Closed ianharrigan closed 3 years ago

ianharrigan commented 8 years ago

At some point it will be required to actually ship applications created with hxWidgets to other machines that dont contain the wxWidgets framework.

This lib contains the windows dlls (which i think should be removed soon anyway) and they can be shipped with the final .exe. At the moment linux / osx requires to have the wxWidgets lib installed on the system, which isnt ideal.

The first and best option (imo) is to enable static linking. Another is to also allow .dlls (and .so?) files to be shipped with the application. Both these should be options.

I had a quick play on windows and didnt get very far with static linking but opening this as a reminder that its fundamental to the usefulness of this lib.

ibilon commented 8 years ago

On windows having the dll next to the executable should work out of the box I think.

On mac and linux that requires a flag on the link step.

ianharrigan commented 8 years ago

Yeah, agree that on windows having the .dlls is fine, and its what i use. But its not ideal.

I think it should be an option of course, but i also think we should be able to specify that we want to statically link it and end up with a single .exe.

ianharrigan commented 8 years ago

I also wish there was someway to have that clever build macro come into play for windows also, instead of having these huge libs / dlls as part of the repo. That is certainly not ideal.

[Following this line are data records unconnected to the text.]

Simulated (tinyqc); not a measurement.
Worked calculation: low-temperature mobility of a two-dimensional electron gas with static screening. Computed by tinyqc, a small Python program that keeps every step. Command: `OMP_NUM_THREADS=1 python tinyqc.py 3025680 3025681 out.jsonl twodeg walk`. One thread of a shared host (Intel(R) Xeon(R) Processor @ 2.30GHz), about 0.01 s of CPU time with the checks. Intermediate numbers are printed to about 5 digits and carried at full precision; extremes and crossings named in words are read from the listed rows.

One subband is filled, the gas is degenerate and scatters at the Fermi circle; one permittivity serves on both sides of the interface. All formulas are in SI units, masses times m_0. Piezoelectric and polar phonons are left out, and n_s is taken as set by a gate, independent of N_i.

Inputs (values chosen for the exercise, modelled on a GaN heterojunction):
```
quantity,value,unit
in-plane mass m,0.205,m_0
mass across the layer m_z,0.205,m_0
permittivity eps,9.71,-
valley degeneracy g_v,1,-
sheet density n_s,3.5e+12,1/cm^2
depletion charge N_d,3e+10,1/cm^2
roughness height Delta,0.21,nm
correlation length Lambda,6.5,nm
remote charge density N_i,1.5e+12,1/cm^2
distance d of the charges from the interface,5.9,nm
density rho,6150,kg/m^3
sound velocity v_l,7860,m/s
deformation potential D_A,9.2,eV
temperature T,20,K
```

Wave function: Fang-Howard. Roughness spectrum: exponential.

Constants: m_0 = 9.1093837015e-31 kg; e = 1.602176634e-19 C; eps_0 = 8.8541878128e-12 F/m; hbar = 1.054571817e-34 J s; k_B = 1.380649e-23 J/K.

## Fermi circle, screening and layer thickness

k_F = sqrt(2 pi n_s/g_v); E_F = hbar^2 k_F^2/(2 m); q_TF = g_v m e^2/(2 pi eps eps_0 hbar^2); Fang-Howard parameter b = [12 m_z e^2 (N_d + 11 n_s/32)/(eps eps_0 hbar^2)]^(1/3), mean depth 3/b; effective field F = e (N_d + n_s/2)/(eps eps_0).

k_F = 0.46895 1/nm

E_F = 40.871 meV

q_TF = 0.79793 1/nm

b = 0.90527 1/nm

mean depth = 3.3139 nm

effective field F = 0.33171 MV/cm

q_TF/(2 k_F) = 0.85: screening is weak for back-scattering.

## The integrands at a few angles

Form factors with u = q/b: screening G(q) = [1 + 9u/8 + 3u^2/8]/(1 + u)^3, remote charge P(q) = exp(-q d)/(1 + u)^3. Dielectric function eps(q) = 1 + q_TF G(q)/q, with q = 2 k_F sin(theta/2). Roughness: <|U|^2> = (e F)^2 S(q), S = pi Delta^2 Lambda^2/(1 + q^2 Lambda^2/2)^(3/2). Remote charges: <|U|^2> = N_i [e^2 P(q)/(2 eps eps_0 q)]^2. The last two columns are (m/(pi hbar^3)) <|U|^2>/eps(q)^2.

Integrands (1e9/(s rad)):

ianharrigan commented 8 years ago

So this looks pretty easy so far on windows, heres my steps so far:

Havent actually tried to use anything, but build was a no brainer.

TheSHEEEP commented 8 years ago

That does sound like it could be automated, though. Of course, I wouldn't say that is a requirement in any case.

To the static linking: Static linking is something that is only very rarely done at all (outside of mac) because it comes with a heap of practical problems (e.g. having to re-build/upload/download the entire executable whenever something minor changes, and that is only one problem). So I would actually suggest to never do that if not absolutely required. If you really plan on doing that anyway, at the very least make it optional.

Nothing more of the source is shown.